MotoGP Riders, Teams Heading To The Island

Will the new world order from Sepang hold up in Australia?


Ben Bostrom
Phillip Island: the best backgrounds in racing. Here, BB155 at speed on the L&M Ducati. Thanks, all our friends at Ducati Corse

The second official preseason MotoGP test of 2017 will take place Wednesday, Feb. 15 through Friday, Feb. 17 at Phillip Island.

Phillip Island is a power track, with long straightaways and flowing curves. It’s very different from Sepang, site of the first test Jan. 30-Feb. 1, which is like most tracks created by F1 designer Hermann Tilke – long straightaways with tight corners at the end and other complexes of slower corners. Nowhere near the flow of the Island.

So it will be interesting to see if the new world order from Sepang hold up in Australia. Maverick Vinales was quickest on his Yamaha, with four different manufacturers occupying the top four spots on the time sheets. Less than one second separated the top 16 riders’ top laps of the test.

Besides looking at the time sheets, MotoGP journalists, photographers and fans also will keep their eyes and ears open for a number of technical details at the test as teams hone their machines.

One, which teams will join Yamaha in debuting their aerodynamic replacements to the protruding fairing “winglets” that were banned from MotoGP after last season.

Yamaha debuted horizontal fins, known in the car world as “ducted vanes,” covered with a smooth-radius carbon fiber piece at Sepang. MotoGP technical stewards deemed the piece to be legal, so expect to see similar solutions unveiled by other teams, possibly at Phillip Island. Suzuki and Aprilia reportedly have spent time recently in the wind tunnel on their “winglet” replacements.

Another interesting technical development to keep an eye on will be the technical direction of Honda’s engines.

Honda tried three different specifications at Sepang: Its 2016 “screamer” engine, a later 2016-spec “big bang” engine featuring an uneven firing order and a 2017 version of the “big bang” featuring a long muffler.

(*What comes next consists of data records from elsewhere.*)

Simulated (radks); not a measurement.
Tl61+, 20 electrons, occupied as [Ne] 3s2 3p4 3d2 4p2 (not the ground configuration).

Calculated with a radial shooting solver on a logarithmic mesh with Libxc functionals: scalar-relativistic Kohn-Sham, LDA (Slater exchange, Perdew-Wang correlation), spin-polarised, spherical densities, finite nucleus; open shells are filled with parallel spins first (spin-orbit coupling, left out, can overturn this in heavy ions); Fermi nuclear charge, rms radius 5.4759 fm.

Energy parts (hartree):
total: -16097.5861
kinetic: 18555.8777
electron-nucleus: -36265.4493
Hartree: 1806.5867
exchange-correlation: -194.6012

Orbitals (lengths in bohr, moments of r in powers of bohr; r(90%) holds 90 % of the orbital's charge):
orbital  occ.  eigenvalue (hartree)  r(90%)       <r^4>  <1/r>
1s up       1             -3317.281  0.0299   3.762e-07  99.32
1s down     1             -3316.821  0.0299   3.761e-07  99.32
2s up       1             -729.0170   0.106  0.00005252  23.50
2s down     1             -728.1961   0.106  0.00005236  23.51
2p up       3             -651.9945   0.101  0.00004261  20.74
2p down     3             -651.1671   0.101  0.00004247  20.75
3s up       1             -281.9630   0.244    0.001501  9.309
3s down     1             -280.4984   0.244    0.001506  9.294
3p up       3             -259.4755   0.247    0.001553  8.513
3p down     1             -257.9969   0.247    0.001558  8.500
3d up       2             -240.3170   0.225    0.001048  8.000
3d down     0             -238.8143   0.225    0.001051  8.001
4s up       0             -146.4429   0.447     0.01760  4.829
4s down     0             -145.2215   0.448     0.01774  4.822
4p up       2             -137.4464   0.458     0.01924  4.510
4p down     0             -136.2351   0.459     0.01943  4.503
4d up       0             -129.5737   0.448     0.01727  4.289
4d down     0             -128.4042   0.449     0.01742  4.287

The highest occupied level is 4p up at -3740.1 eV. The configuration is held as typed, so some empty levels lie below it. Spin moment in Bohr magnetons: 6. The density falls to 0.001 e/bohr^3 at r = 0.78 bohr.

The common problem with all of Honda’s engines last season – managing power under acceleration – remained apparent at Sepang. So it will be interesting to see Honda’s progress.

Close attention also will be paid to the carbon-fiber “salad box” mounted under the seat of the Ducati Desmosedici GP17. Everyone in the Ducati camp was tight-lipped about the device. Speculation ranged from a gyroscope to prevent wheelies to a device to cut down on tire chatter under braking.